Show #273 – 15 January 2001

  • Totally Buff ask if anyone else has anything to share about Goldberg. Jeff Jarrett certainly does! Mostly, he wants to talk about how Goldberg never beat him. Really? Not even in 1997? I’m going to check this later. Also, he calls the guy a SLAPNUTS one final time, which of course he would.
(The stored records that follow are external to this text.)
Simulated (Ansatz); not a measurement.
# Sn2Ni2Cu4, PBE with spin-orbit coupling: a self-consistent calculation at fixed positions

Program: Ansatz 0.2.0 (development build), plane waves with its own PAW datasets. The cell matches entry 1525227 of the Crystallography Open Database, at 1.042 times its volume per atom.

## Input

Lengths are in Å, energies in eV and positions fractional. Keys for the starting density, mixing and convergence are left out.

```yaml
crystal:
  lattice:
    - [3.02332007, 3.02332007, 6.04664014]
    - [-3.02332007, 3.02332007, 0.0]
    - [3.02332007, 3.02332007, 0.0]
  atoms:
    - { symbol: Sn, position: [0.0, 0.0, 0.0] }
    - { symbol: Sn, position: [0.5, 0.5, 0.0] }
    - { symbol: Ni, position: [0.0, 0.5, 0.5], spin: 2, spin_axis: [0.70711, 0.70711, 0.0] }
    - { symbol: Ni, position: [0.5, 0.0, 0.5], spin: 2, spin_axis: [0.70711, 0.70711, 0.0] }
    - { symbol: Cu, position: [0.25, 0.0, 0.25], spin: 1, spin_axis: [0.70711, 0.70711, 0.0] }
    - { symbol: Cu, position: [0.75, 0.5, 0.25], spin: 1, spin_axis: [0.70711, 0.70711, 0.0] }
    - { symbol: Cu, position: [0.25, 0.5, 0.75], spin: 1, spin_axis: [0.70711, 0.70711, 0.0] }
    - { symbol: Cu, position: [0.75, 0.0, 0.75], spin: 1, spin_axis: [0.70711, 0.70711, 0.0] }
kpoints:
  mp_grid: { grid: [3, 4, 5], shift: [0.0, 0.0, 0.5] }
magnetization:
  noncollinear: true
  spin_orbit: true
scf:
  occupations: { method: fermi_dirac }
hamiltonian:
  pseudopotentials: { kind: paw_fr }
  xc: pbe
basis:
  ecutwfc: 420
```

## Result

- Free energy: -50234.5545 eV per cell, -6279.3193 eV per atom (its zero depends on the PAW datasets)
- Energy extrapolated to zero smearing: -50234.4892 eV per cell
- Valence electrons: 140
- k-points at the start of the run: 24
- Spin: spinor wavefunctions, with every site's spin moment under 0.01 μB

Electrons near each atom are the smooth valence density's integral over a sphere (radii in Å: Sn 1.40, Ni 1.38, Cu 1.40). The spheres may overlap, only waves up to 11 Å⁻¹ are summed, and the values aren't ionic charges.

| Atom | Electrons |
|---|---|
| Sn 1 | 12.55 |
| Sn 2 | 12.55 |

Monday Nitro, 12/6/99. Goldberg pins Jarrett in a Lumberjack match after a Jackhammer.

  • Thanks 1
Posted (edited)
16 hours ago, Curt McGirt said:

I had to look this up and found it on Dailymotion under "Goldberg's Funeral" parts 1 and 2 (be careful because the Sid footage IS in there so skip ahead on part 1). As good as the crap in the coffin and the phony seriousness is probably Luger's Steiner-esque speech where he garbles damn near everything and has the exact same Minnesota accent 😄

Luger's fumblemouth only makes some of his promos funnier. He'd gotten more fumblemouthed over the years, which of course culminated in the YOUR T-SHIRTS ARE TOO TIGHT, BILLY promo that is an absolute classic. 

Edited by SirSmUgly
  • Like 1
Posted

Thunder Interlude – show number one hundred and forty-four – 17 January 2001

"The WCW Gang is simply better off wrestling longer television matches"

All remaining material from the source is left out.